Previously, a number of models have been proposed to correlate capillary pressure and relative permeability with water saturation (Killough 1976; Carlson 1981; Skjaeveland et al. 2000; Masalmeh et al. 2007; Nono et al. 2014). However, Killough and Carlson models are developed for a water-wet condition which does not represent the real situation in the transition zone. The models also make use of Land’s type Soi and Sor relationship (Land 1968), which is not fit for our mixed-wet transition zone case. Skjaeveland et al. (2000) introduced the oil-wet branch referring from the Brooks and Corey method of water-wet branch equation and extended it to the mixed-wet reservoir for capillary pressure correlation, Skjaeveland’s relative permeability hysteresis model shows better predictions but requires a lot of inputs that are not always available at laboratory scale. Masalmeh et al. (2007) introduced a modified Darcy method which is fit for the intermediate-wet system. Nono et al. (2014) presented their hysteresis experiment on two unimodal and bimodal pore system of carbonate rocks and present a new kr hysteresis model, using the bounding kr (relative permeability) curves and incorporating wettability change, which is quite promising for dynamic modeling of the transition zone. Hysteresis models for different wetting conditions are discussed in the following sections.
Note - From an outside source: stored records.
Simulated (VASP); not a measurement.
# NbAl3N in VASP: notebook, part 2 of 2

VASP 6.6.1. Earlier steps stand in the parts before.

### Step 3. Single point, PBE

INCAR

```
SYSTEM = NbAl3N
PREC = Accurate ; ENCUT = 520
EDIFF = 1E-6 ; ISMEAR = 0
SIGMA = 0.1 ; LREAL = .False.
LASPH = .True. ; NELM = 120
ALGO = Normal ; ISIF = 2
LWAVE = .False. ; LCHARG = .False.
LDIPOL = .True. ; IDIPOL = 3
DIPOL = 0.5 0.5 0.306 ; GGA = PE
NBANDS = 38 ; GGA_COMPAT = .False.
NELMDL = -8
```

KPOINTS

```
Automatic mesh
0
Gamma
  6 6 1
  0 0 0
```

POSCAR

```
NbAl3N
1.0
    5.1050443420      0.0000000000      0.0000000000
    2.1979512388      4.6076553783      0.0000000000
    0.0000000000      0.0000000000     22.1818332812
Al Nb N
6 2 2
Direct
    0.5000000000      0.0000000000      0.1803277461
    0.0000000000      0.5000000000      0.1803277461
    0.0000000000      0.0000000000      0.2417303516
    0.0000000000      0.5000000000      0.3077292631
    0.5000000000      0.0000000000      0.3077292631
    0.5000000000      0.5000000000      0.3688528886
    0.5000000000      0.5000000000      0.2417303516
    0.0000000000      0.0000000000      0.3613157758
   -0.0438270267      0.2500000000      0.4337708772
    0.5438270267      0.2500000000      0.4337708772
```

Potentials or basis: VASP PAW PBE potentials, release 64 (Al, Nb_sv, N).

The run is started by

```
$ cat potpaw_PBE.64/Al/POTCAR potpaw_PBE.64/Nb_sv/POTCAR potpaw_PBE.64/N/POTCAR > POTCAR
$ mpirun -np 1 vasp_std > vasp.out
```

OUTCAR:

The Killough (1976) hysteresis model

The Killough model for relative permeability was developed based on the Land’s correlation of relative permeability hysteresis. Land’s method was generally considered for determination of imbibition relative permeabilities. Killough used a parametric interpolation method using the following equation:
$$ k_{\text{rN}}^{\text{Im}} \left( {S_{\text{N}} } \right) = k_{\text{rN}}^{\text{Dr}} \left( {S_{\text{N}}^{\text{Hyst}} } \right).\left( {\frac{{S_{\text{N}} - S_{\text{Nr}} }}{{S_{\text{N}}^{\text{Hyst}} - S_{\text{Nr}} }}} \right)^{\lambda } $$
where \( \lambda \) is a given parameter.
When normalized experimental results are available, then the above equation can be modified as follows:
$$ k_{\text{rN}}^{\text{Im}} (S_{\text{N}} ) = k_{\text{rN}}^{\text{Dr,Exp}} (S_{{{\text{N}} }}^{\text{Hyst}} ) \times \left[ {\frac{{k_{\text{rN}}^{{\text{Im} b , {\text{Exp}}}} (S_{{{\text{N}} }}^{\text{Norm}} ) - k_{\text{rN}}^{{\text{Im} b , {\text{Exp}}}} (S_{\text{Nr}}^{\text{Max}} )}}{{k_{\text{rN}}^{{\text{Im} b , {\text{Exp}}}} (S_{{{\text{N}} }}^{\text{Max}} ) - k_{\text{rN}}^{{{\text{Im}}b , {\text{Exp}}}} (S_{\text{Nr}}^{\text{Max}} )}}} \right] $$
where \( S_{\text{N}}^{\text{Norm}} = \left[ {\frac{{(S_{\text{N}} - S_{\text{Nr}} ) \times (S_{\text{N}}^{\text{Max}} - S_{\text{Nr}}^{\text{Max}} )}}{{S_{\text{N}}^{\text{Hyst}} - S_{\text{Nr}} }}} \right] + S_{\text{Nr}}^{\text{Max}} \)
On the other hand, imbibition (krw) for a given trapped nonwetting-phase saturation (SN) can be calculated by using the following equation:
$$ k_{\text{rw}}^{\text{Im}} (S_{\text{N}} ) = k_{\text{rw}}^{\text{Dr,Exp}} (S_{\text{N}}^{\text{Hyst}} ) + \left[ {\frac{{k_{\text{rw}}^{\text{Im,Exp}} (S_{\text{N}}^{\text{Norm}} ) - k_{\text{rw}}^{\text{Im,Exp}} (S_{\text{N}}^{\text{Max}} )}}{{k_{\text{rw}}^{\text{Im,Exp}} (S_{\text{Nr}}^{\text{Max}} ) - k_{\text{rw}}^{\text{Im,Exp}} (S_{\text{N}}^{\text{Max}} )}}} \right] \times \left[ {k_{\text{rw}}^{\text{Im,Exp}} (S_{\text{Nr}} ) - k_{\text{rw}}^{\text{Dr,Exp}} (S_{\text{N}}^{\text{Hyst}} )} \right] $$

The Masalmeh et al. (2007) model (modified Corey model)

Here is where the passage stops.